I have been a microservices skeptic and favored monolith software architecture.
The social network that I built, nderground.net, was a monolith.
In additon to the problems discussed in this post, there is the problem of communication. Many groups use communication frameworks like RabbitMQ. This can make debugging and deployment more difficult.
Recently, however, I have had an experience that showed me how microservices can be an advantage.
I am consulting for a company with a large application that is divided into microservices. I am working on a complex database upgrade/port where all of the access to this database is isolated in the microservice.
The microservice architecture has had a couple of advantages. By confining all knowledge of and access to the database to a microservice, the architecture has guaranteed that access to the database has not creeped into other components. This makes the database upgrade easier becasue all issues are isolated in one microservice.

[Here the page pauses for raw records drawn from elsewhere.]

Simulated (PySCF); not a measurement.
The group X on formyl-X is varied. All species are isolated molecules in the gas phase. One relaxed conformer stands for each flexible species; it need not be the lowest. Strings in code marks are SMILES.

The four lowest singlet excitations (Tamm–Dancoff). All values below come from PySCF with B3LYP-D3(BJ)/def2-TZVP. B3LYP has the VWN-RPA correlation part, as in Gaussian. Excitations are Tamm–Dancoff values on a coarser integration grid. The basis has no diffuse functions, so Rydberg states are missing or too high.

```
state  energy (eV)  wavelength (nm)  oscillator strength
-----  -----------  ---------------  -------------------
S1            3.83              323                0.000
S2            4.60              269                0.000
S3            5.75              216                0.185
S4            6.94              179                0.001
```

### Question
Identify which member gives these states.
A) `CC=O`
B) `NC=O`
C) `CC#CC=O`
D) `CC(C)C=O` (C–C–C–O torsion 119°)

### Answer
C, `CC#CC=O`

All of the software is currently using Java 8. For the upgraded database, the new driver only works with Java 11 and above. Because there is a microservice architecture, the module I am working on can be moved to Java 11, while the rest of the system can still use Java 8 until they decide to upgrade.
If the entire system had to be moved to Java 11 it might have killed the database upgrade project (although that would be an unfortuante choice).
The microservices architecture also allows isolated testing, so this component can be verified by the existing tests. These tests take about two hours to run. Testing the entire system in the database port would be more time consulting and complicated.
If there is a relatively small software engineering group, a monolith is the best choice since it can be developed and deployed more rapidly.
Once the system grows to the point where there is a larger group, microservice may be an advantage since it provides the isolation in the project I am working on.
As this post notes, there are always costs and tradeoffs. One of those is often that only a small group understands a particular microservice, since everyone else can treat it like a black box. In the case of the microservice I am working on, only a few engineers have experience with the software.